Beefy Boxes and Bandwidth Generously Provided by pair Networks
Welcome to the Monastery
 
PerlMonks  

Re^2: getting LWP and HTML::TokeParser to run

by Perlbeginner1 (Scribe)
on Oct 10, 2010 at 12:25 UTC ( [id://864474]=note: print w/replies, xml ) Need Help??


in reply to Re: getting LWP and HTML::TokeParser to run
in thread getting started with LWP and HTML::TokeParser

Hello Marshall

many thanks for the reply! i can do as you adviced. I can see the 5081 results.

Now i have to get the sub-pages pages. I have to "click" via LWP to follow these links - all 5081 of them.
And then i have to do the Job with HTML-TREEBuilder or use HTML::TokeParser!
I for one prefer HTML::TokeParser since i know this a little bit.

i have very very little experience with HTML::TokeParser (not too much - so i guess that the parser-part will be something over my skills)
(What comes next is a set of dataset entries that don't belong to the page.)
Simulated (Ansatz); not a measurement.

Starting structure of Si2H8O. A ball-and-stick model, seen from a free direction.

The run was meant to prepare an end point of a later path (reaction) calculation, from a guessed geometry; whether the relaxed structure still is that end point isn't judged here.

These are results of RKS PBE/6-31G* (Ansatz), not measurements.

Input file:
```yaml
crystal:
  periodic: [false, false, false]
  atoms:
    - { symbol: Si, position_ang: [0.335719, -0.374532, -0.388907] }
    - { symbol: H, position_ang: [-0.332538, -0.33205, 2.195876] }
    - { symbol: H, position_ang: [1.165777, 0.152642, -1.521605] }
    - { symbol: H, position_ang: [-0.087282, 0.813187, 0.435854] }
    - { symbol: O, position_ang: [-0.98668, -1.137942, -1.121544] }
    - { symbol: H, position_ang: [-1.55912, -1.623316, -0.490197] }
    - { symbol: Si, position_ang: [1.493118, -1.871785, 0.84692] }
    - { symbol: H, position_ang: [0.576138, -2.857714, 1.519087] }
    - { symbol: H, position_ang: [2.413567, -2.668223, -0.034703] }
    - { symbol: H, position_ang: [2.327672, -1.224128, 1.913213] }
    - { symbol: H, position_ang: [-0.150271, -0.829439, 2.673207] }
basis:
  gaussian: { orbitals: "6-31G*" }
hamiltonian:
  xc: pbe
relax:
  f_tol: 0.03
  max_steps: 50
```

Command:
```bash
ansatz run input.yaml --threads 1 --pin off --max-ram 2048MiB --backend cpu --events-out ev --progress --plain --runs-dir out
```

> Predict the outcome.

but as first things come first how should the LWP-Part look!?

any and all help will be greatly appreciated!

perlbeginner1
  • Comment on Re^2: getting LWP and HTML::TokeParser to run

Replies are listed 'Best First'.
Re^3: getting LWP and HTML::TokeParser to run
by marto (Cardinal) on Oct 10, 2010 at 13:22 UTC

    Here is an example which uses WWW::Mechanize to visit the page, populate the field and submit the form. Error checking is left as a exercise for you, this is a short example to get you started:

    #!/usr/bin/perl use strict; use warnings; use WWW::Mechanize; my $url = 'http://www.kultusportal-bw.de/servlet/PB/menu/1188427_pfhan +dler_yno/index.html'; my $mech = WWW::Mechanize->new(); $mech->get( $url ); $mech->field('einfache_suche','*'); $mech->submit(); # $mech->content now contains the results page.

    I can't read German, so you'd better check that you're not breaking any site policy regarding automation.

      I'm not an expert in robots.txt but I would understand http://www.kultusportal-bw.de/robots.txt as 'no agents allowed'.

      # robots.txt von 17-8 Uhr # email Sammler draussenbleiben User-agent:EmailCollector Disallow: / # Robots die durchdrehen fliegen raus User-agent: GagaRobot Disallow: / # Allow anything User-agent: * Disallow: Disallow: *ROOT=1161830$ Disallow: */servlet/PB/-s/*

        Really, IIRC this looks as though only user agents 'EmailCollector' and 'GagaRobot' are dissalowed. All other user agents are dissalowed from seeing '*ROOT=1161830$' and '*/serverlet/PB/-s/*', but as specified under their '# Allow anything' comment.

        Update: In my previous post I was really warning against documented terms of use, as I say I can't read German so am unable to tell if the site has any.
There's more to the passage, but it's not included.